Initially, things between the couple are warm, with Laura chatting merrily away about her new life in advertising, her new boyfriend and her mother’s illness, which is why she’s come. (Some of the dialogue feels improvised, and is mostly fresh and credible.) Things have gone less well for Ramon, who, in what he feels is self-betrayal, is now selling micro-credits, has two kids and is separated.
The mood changes when Ramon directly asks Laura why she left him, and it emerges that back in the day they were anti-government activists, but of two very different kinds: Ramon was a working-class boy from Cuzco, with a belief in fighting for “the people.” while Laura was middle-class, and so presumably only engaged at the intellectual level. Indeed, she no longer understands who “the people” are. The real reason for their split is dramatized in an event which suddenly moves the pace up a gear, and in Ramon’s reaction to it, which might be summarized as: “You can take the boy out of the conflict, but you can’t take the conflict out of the boy.”

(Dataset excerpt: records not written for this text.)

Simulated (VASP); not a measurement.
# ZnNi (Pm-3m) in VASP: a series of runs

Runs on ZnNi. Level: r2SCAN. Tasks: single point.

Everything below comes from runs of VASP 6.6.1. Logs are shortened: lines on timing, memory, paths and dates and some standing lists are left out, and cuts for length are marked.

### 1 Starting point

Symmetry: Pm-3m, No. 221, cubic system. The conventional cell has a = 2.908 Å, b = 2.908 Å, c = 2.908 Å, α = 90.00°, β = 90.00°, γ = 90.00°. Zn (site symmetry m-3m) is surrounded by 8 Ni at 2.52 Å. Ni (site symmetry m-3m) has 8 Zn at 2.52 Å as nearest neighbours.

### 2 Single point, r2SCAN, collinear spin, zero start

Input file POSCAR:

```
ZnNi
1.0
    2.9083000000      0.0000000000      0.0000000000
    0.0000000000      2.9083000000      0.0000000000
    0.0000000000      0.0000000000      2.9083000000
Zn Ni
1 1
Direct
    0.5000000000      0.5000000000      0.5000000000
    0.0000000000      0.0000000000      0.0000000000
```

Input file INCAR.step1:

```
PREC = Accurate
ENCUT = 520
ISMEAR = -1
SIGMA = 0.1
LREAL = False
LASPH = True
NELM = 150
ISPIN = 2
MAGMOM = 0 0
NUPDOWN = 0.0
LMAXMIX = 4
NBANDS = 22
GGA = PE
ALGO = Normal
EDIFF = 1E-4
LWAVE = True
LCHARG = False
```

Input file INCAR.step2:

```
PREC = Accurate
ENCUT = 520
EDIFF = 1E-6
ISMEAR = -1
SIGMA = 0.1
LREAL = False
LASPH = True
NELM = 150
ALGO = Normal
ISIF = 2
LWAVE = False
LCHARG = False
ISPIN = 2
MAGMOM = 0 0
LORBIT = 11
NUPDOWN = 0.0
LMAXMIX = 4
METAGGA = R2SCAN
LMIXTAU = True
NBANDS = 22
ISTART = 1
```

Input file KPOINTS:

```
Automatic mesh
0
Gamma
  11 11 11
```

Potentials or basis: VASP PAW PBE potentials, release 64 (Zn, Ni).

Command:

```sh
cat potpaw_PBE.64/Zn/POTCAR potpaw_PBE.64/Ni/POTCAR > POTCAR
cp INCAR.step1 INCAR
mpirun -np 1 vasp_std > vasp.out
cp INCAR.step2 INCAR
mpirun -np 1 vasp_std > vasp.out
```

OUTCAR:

To foreign viewers, “anti-government activists” in Peru generally means Shining Path, the Communist collective group through which during the 1980s Abimael Guzman sought to impose on the country the political vision of Mao with terrible, bloody and still reverberating results. The script here is quick to distance Ramon and Laura from such extremes, since that might well destroy sympathy for them in an instant. There are perhaps too few historical specifics mentioned, very few place names or dates, and in this regard the script sidesteps the thorny issue, empathy-wise, of just how much violence Ramon and Laura have “unloaded” (Laura’s word) on other human beings in the past.
In Peru, as in many countries, people who have killed still wander the streets, chatting to one another like characters in a Linklater movie, and it’s in this that One Last Afternoon transcends its time and place: These characters could be survivors of any formerly violent political group, anywhere.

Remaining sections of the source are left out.